Carl Burnett made reference to write directory delegation in DFS (I think 
???*****).  I'm guessing that the issues of lack of shared semantics that 
he mentions could be worked around, if it was worth it.  But I wonder 
about the effects of communications problems, as I mentioned above, 
particularly in an internet environment.  So I would be interested in 
hearing about actual experiences with this.  Is it worth it, given that
spec-ing and implementing this is liable to be a lot of work?

There are number of other issues that people have brought up that seem 
to be inter-related:

     Delegated directory contents as READDIR or READDIR+ (or what is 
     the role of attributes?).

     Synchronous or asynchronous notification.

     Notification of changes vs. a clear-your-dnlc-for-directory model.  
     (raised by Tom Talpey in some private e-mail).

These all relate to the issue of what write delegations are intended to 
do (Oh Gosh, I need a Problem Statement :-).  So the following things are 
possibilities (not mutually exclusive). I'm particularly interested in 
additions to this list, except when they complicate the design.  Come to 
think of it, I'm not interested in changes to the list :-), but I know 
that won't stop anybody.

     Enable files to be accessed without significant server interaction 
     when they exist in read-mostly directories, or rather, in directories 
     that are not being written by other clients.

     Tracking changes in a specific directories for programs that display 
     directories for GUI tools, without ugly polling.
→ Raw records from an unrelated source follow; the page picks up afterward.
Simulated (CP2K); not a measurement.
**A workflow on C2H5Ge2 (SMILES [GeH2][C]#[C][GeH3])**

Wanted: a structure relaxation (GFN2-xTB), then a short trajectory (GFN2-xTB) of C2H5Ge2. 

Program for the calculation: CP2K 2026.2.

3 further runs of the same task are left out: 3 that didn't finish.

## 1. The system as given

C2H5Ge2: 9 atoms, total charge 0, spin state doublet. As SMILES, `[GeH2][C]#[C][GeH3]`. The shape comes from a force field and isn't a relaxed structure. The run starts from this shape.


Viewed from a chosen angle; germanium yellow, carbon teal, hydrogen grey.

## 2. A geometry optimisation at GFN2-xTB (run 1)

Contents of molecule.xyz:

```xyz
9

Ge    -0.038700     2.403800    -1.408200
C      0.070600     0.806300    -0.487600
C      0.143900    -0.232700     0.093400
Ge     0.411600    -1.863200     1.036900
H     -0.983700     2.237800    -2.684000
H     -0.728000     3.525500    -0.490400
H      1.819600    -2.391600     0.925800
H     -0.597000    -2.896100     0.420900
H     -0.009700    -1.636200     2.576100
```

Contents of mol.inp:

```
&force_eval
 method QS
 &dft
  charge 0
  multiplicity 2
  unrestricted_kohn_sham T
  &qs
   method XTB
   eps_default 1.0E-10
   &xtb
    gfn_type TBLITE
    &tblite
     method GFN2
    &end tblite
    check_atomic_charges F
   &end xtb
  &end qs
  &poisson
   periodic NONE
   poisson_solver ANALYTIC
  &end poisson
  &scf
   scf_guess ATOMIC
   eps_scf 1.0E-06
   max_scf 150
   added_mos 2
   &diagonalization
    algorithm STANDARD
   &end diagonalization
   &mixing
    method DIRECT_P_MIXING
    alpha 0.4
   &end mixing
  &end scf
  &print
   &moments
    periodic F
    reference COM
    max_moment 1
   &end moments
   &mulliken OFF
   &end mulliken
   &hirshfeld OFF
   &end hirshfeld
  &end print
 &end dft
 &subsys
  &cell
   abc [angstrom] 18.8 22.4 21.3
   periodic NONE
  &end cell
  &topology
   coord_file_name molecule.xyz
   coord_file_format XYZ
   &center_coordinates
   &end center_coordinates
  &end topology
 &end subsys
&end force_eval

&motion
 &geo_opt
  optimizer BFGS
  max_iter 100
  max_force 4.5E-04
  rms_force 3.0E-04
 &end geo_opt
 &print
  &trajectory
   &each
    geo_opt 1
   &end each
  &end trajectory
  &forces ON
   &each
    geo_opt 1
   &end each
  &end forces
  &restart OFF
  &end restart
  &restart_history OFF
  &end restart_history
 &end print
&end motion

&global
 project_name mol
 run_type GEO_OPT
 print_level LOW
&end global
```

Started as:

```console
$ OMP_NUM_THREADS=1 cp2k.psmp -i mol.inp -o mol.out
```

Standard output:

     Accessing non-existent files in a non-changing directory, presumably 
     one which exists :-), or the issue of ENOENT lookups/opens mentioned 
     by Carl Burnett.

Let's first consider the issue of asynchronous vs. synchronous notification.  
The motivation for asynchronous notification is that it is better from the 
server's point of view in that operations will not be held up due to network 
problems or a client not responding quickly to a callback (or being down) 
and that even when everything is working OK there is a cost in that a delay 
equal to twice the latency to the most distant notified client is added.

So the issue boils down to whether asynchronous notification will do the job.  
Carl's comments have caused me to rethink the issue and I've decided that 
they won't, at least for anything other than the case of the GUI tools.  So 
I think I'm back in the synchronous notification camp.

Tom Talpey (private e-mail) has raised the issue of whether change notifica-
tion is worth it at all, and whether instead you just have a recall/revoca-
tion event and let the client just get his delegation again and refetch the 
modified directory contents.  This does make the feature easier to spec 
(e.g. There is a tough case of sequencing notifications and successive 
READDIR's when fetching a big directory, as well as a more complicated set 
of callbacks to define).  However, I worry about very large directories and 
the effort of refetching, when there is a modest level of exogenous
directory change.  What do other people think?  I think I'm going to go 
forward trying to do the notifications, unless it turns out  that the 
complexities make this too difficult to do for v4.1. 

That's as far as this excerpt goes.